Shelf Improvement: Death in Danzig
Stefan Chwin’s Death in Danzig is one of the contemporary classics of Polish literature and was translated into English in 2004. Yet it remains largely unknown in the English-speaking world, so I’m taking the liberty of presenting it again. Written in Polish in 1995 under the title Hanemann, the novel tells the story of a German doctor in Danzig who stays behind after the city falls to the Russians, and of the Poles who move into his life.
The end of World War II saw the largest human migrations in Europe since the early Middle Ages. Stalin redrew the map, and the Germans were thrown out of East Prussia, Pomerania, and Silesia. The Poles were then thrown out of Lithuania, Belarus, and Ukraine, and shipped to the “recovered” lands in the west of the new Poland. And in addition to this massive forced transplantation of people was the genocide of the Jews, who had made up a significant proportion of the urban population before the war in all of these places. What this meant in the reality of everyday life was that an enormous number of people in Poland were suddenly living in apartments and houses that not long before had been someone else’s, often with the belongings of the previous occupants still left behind. This is a novel that deals with this fundamentally strange situation.

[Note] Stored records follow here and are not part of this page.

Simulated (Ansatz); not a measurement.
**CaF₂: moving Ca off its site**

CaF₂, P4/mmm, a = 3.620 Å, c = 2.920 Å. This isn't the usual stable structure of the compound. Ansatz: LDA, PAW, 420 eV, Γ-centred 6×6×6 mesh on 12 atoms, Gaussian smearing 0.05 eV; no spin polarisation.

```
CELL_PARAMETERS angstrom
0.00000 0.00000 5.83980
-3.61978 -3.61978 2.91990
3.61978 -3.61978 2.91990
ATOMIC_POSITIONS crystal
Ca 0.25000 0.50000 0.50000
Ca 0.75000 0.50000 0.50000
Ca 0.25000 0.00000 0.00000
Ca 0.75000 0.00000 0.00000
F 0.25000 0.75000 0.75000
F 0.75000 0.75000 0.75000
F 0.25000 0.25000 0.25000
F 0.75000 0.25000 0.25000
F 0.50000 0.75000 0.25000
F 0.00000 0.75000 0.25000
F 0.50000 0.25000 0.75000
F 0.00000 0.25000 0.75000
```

Hanemann was a doctor, wealthy enough to have lived in one of the more luxurious districts of Danzig, but despondent enough to not find the strength to leave as the Russian army drew near. In the spring the Polish family of the narrator, fleeing the destruction of Warsaw, come to Gdańsk looking for a new life and choose an apartment in the same building as Hanemann. They are joined by Hanka, a Ukrainian woman, and a homeless, speechless child. There they all live together, refugees of a world destroyed, all scarred in various ways by the war, as post-war communist Gdańsk takes shape around them. Connecting them all tenuously to the past is Hanemann, who remains indifferent to all the changes, until Hanka attempts to commit suicide.
This is a novel of things left behind, of the articles of everyday use that surround us. And let it suffice to say that pre-war German stuff is nicer. When the Polish family shows up in the upper middle class enclave where Hanemann lives, their stuff is paltry, and of a definite inferior quality. No, the Germans in Danzig had it good, life was well ordered and rich in beautiful household objects, and you get the feeling that Chwin has enormous respect for their appreciation of material possessions. Each small object is lovingly described, each finely embroidered linen bedsheet is given a life of its own. If there are objects with names you’ve never heard of, that’s not an accident. Chwin is meticulous in naming all the objects that populated a pre-war middle-class apartment. Whether or not one agrees with this apotheosis of pre-war bourgeois life, this is a beautiful novel, wonderfully translated, that gives a view onto one of the most dramatic events of the 20th century.